13 Money Lessons From Warren Buffett Through Shareholder Letters

“Whether talking about socks or stocks, I like buying quality merchandise when it is marked down.”

Warren Buffett

As a college professor, I assign reading and a paper on the legendary Berkshire Hathaway’s  CEO and Chairman Warren Buffett’s latest Letter to Shareholders to my finance students. They are always enthusiastic to discuss the letter and watch videos of the “Oracle of Omaha.”

Buffett writes his own shareholder letters. I have read the letters annually for years and find them fun, enlightening and educational. The letters contain his gems on the economy, financial markets, money management, investing, running businesses and his unwavering optimism for America.

Buffet’s “aw shucks” attitude is refreshing from the Wall Street I spent most of my career in. When I visited a CEO in Omaha from one of the emerging telecom companies, we “ran” into Buffett in the building’s lower level cafeteria where he was carrying Coke and chips. It instantly made me feel like I was in the best restaurant on the planet, rather than a mere cafeteria where I was holding my own tray. If Warren could eat here, so could I.

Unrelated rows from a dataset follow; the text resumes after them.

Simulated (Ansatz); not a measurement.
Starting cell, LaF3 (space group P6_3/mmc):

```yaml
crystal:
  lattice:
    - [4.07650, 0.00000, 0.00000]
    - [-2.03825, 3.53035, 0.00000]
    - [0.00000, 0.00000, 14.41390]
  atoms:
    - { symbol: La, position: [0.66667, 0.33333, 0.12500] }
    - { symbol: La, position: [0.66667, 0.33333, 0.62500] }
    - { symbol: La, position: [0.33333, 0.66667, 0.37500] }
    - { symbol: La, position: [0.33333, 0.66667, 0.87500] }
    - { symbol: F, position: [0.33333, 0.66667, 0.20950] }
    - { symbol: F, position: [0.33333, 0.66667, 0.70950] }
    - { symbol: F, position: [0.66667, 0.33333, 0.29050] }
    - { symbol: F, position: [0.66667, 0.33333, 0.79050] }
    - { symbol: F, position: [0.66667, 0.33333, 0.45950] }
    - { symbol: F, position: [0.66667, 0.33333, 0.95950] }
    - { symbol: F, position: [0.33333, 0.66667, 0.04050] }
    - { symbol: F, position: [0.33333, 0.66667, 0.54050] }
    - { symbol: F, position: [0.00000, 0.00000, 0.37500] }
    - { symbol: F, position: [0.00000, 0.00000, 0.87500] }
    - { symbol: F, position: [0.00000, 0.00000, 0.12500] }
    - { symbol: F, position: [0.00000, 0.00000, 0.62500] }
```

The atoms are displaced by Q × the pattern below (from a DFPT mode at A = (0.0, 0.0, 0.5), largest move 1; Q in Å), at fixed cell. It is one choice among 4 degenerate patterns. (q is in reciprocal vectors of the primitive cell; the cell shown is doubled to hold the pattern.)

Buffett has been a great inspiration for my students who often come from modest means. His letters are great money lessons easy to learn. His iconic quotes as well as that of Charlie Munger’s (his Vice Chairman) often come from these letters.

13 Money Lessons From Buffett’s  Annual Letters:

 1. Berkshire’s Long Term Performance Exceeds S&P 500

Billionaire Warren Buffett is considered to be one of the best investors of all time. Buying Berkshire Hathaway shares is the best way to own a piece of his success. Consider the shares’ long term performance against the S&P 500, a market proxy.

Berkshire Hathaway shares realized strong compound annual growth for 1965-2018. They grew 20.5% (shares do not pay dividends) compared to 9.5% for  S&P 500, including dividends. That reflects outperformance of 36 years. If Warren Buffett was a baseball player, his outstanding .679 batting average would let him own Baseball’s Hall of Fame!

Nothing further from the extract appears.